Source: Psi Chi R Contest - July
The Psi Chi R Contests are a great way to practice base R. Click Source for more info.
julycontest=read.csv('July_R_Contest.csv')
head(julycontest)
#Write a script that will filter out participants who don’t have any siblings
julycontest_subset = subset(julycontest,Siblings==0)
#Create a variable called SUmarij by adding YRBS8 + YRBS14
julycontest_subset$SUmarij=julycontest_subset$YRBS8 + julycontest_subset$YRBS14
#Find the average number of times participants have used marijuana
julycontest_mean=mean(julycontest_subset$SUmarij,na.rm=T)
print(julycontest_mean)
## [1] 2.243243
#Transform SUmarij into a binary variable where 0 = never used marijuana, and 1 = has used marijuana
julycontest_subset$mari_binary= ifelse(julycontest_subset$SUmarij=='Never Used',0,'Has Used')
write.csv(julycontest_subset,file='see.csv')

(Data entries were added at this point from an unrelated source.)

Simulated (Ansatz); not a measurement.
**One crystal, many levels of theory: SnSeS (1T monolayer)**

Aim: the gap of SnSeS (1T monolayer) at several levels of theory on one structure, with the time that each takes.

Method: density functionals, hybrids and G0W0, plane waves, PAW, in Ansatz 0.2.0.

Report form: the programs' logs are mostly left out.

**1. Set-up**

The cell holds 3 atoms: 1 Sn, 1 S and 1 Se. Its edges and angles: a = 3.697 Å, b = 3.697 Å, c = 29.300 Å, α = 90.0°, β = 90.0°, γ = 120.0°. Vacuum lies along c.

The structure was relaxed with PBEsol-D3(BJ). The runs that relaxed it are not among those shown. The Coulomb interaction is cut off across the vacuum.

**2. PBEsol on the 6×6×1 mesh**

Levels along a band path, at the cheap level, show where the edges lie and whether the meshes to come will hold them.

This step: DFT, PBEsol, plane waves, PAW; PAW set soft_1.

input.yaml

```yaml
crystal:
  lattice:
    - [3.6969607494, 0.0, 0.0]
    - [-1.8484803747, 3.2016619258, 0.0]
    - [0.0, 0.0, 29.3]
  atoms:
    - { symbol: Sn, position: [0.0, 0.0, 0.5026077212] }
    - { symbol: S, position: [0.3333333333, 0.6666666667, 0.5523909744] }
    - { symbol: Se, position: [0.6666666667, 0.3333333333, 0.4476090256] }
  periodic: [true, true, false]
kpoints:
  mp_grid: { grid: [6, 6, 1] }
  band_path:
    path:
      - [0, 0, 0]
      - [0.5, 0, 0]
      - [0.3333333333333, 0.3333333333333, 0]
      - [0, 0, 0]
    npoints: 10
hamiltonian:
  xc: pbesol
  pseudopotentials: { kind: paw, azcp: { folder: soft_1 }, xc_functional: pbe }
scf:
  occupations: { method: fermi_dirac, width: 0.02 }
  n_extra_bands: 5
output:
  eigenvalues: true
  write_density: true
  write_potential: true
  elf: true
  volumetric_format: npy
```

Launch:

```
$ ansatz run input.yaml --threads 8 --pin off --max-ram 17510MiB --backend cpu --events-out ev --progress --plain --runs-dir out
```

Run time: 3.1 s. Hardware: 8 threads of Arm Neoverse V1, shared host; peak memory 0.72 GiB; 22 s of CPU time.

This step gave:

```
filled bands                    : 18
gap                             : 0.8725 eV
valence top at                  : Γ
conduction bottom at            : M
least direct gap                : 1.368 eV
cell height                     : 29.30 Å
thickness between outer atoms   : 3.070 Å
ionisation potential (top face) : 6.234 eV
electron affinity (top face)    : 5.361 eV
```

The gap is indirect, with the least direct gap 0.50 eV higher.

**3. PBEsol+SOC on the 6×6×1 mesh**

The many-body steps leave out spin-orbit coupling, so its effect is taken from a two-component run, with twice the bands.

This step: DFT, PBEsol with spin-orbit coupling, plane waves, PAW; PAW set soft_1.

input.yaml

#Use cross-tabs to make a table that shows the counts of marijuana use (never used/has used) by gender
table_counts=table(julycontest_subset$mari_binary,julycontest_subset$Gender,useNA='always')
print(table_counts)
##
## 1 2 <NA>
## Has Used 20 16 1
## <NA> 0 0 5
#Test if there is an association between marijuana use and number of siblings someone has
corr_test=cor(julycontest_subset[,c('Siblings','SUmarij')], use='pairwise.complete.obs')
## Warning in cor(julycontest_subset[, c("Siblings", "SUmarij")], use =
## "pairwise.complete.obs"): the standard deviation is zero
print(corr_test)
## Siblings SUmarij
## Siblings NA NA
## SUmarij NA 1